Paradise is not immune to “bad guy” doings.

Everyone hates to learn a lesson the hard way. So let me be that person for you, since I just went through a car break in, losing all my personal information, along with tons of electronics, etc. – and you can learn from my lesson. I’m “local” and let my guard down, not realizing that most of my Hawaiian friends have made rip-off avoidance’ a life long habit that has served them well. And it’s not like they didn’t warn me and give me advice! They did. Good advice. But I, just l like most tourists, filled up the car for a full day’s outing, trying to be prepared for all possibilities. Such is when you are most vulnerable to how the crooks here work. They set themselves up at places on the North Shore – even busy places, or Makapu’u lighthouse (it has a long reputation of break-ins), or even shopping center parking lots (Ward Center comes to mind). They know all the basic rental car models. They know you have stuff with you. They expect tourists to have stuff. They might even see you safely’ put your valuables in the trunk. They might hit you there, or they might follow you to your next stop. They’ll hit a local when you broadcast your belongings in plain sight. Usually they break a window. The other approach (that happened to us), they saw us set up on the beach. They picked up our stuff – including the key – went to the parking lot, found the car, cleared it out and then took off with the key to keep us stranded longer so they’d have more time to use our credit cards. We were lucky they didn’t take the car too!

This has been a difficult recovery process, and I live here and have back up resources. So let’s take steps to keep it from happening to you when you visit. We want you to love Hawaii 100%…. which is hard if you’ve lost x% of your stuff.

I have to believe that leaving your stuff in a hotel room is safer than leaving it in your car.

Don’t pick a showy rental car. Pick a color that will most blend in with all the rest. (Makes it harder to follow). Try to get a trunk. If you keep the body of the car stripped clean of touristy items…. Maps, water bottles, souvenirs, sunscreen, then you look less likely to have valuables in your trunk. Your car won’t attract attention. Don’t ever put something in your trunk where you think you could be watched. I read that if you put a camera in the trunk, go to your spot, do what ever, swim, etc, and then come back and get the camera out and take pictures as the last thing you do before moving on.

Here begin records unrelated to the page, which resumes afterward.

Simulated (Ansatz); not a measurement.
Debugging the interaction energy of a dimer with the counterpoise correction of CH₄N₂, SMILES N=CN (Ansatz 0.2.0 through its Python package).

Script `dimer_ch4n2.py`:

Make a copy of your passport, driver’s license, credit cards, phone company telephone number and insurance info. Keep that paper, plus one credit card, plus $20- $40 dollars in a water tight bag and keep it with you at all times. Only have one key, and also keep it in on your person, even when swimming. (Keep electronic keys in a dry bag so they don’t get wet.) Leave everything else in the hotel room. One friend even keeps his towels in the car and then buries his slippers in the sand when he’s out surfing. (nice slippers always get picked up’). And keep bus money on you too. Luckily, no matter where you get stranded (unless up in the mountains) you can get back to home base on the bus. That’s what I did.

This is a long post, I know. But I don’t want your North Shore experience to feel like a crashing wave when it should be like this:

5 COMMENTS

  1. Bummer…I'm so sorry that happened to you. Always some criminal element no matter where you go; even in Paradise. I had my stereo stolen in Aiea Hgts. Shopping Center parking lot once. Broad daylight and security notwithstanding. I do try to pass on those safety tips to visitors too.

  2. It is a common problem in many places.  Colorado had a rash of vehicle thefts at trail-heads because people would leave their cars and head out on a hike.  I think Hawaii just seems so relaxed that it's easy to let precautions slide.
    Glad you made it home safely, and best wishes in putting the pieces back together!

  3. Thank you for sharing your experience, theft is not something you think much about until it is too late.  Sorry to hear about your experience but I think we can all learn something from it!

  4. It appears to me that the police in Hawaii are more reactive than proactive when it comes to thefts. Putting bait cars in the right spots and locking away the thefts could help in preventing some of these thefts.